Recreational vehicles can be a cyclical and competitive industry, but Polaris (PII 0.93%) has a remarkable track record of growth and profitability that puts it ahead of other players in the industry, like Harley-Davidson (HOG 2.50%) and Arctic Cat (ACAT). Even at a premium valuation, Polaris can power up your portfolio for years to come.

A high-quality company
Polaris designs and manufactures off-road vehicles, including ATVs, side-by-side vehicles and snowmobiles. The company also produces on-road vehicles like motorcycles and low-emission vehicles, as well as garments, parts, and accessories.

The company´s management team, led by CEO Scott Wine, has done a superb job at generating growing sales and earnings for investors over the long term, despite the economic uncertainty that has affected the recreational vehicles industry over the last years.
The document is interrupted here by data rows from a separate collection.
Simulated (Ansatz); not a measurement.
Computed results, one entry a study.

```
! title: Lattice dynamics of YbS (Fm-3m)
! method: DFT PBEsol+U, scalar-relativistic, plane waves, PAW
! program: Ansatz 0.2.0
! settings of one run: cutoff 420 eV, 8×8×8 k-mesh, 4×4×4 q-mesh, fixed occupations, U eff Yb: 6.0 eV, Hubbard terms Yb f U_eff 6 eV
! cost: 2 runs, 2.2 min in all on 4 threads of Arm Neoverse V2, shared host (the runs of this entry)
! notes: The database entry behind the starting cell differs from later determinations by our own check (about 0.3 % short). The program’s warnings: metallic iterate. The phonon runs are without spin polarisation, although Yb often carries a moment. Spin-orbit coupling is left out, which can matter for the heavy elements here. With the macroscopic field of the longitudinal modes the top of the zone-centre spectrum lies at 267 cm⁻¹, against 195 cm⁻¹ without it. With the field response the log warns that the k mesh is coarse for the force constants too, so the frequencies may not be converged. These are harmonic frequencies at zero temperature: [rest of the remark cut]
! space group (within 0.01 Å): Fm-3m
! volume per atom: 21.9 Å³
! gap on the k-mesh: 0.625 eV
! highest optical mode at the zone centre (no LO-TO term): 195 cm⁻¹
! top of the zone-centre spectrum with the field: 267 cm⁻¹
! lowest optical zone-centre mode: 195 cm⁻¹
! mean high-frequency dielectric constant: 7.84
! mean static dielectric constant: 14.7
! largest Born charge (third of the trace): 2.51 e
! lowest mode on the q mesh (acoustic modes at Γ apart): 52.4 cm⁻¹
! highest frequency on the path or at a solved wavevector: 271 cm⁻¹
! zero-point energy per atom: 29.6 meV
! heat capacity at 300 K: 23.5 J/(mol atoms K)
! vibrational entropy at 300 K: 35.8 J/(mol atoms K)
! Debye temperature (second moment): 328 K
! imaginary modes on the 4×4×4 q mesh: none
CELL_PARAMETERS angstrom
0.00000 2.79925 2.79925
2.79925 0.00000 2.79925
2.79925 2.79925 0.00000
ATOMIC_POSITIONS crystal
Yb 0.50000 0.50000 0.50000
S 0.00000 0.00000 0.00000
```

Recreational vehicles are discretionary big-ticket items, and they can be very sensitive to fluctuating economic conditions. Polaris is no exception to the rule; the company suffered a revenue decrease of more than 19.6% in 2009 because of the lingering effects of the Great Recession.

However, when compared against competitors like Harley-Davidson and Arctic Cat, Polaris has proven an unmatched ability to grow sales and earnings through the ups and downs of the business cycle.

This superior financial performance did not come out of thin air: a strong brand presence and a focus on quality and innovation have allowed the company to gain market share in the power-sports market over the last years.

Source: Polaris Investor Presentation

Polaris benefits from a wide distribution network of nearly 1,650 dealers in North America, and 1,100 international dealers. In addition to that, the company has made a series of recent acquisitions like Indian Motorcycle and Axiam Mega – a French company which manufactures on-road quadricycles and light-duty commercial vehicles in Europe – to broaden its market presence and capitalize more growth opportunities.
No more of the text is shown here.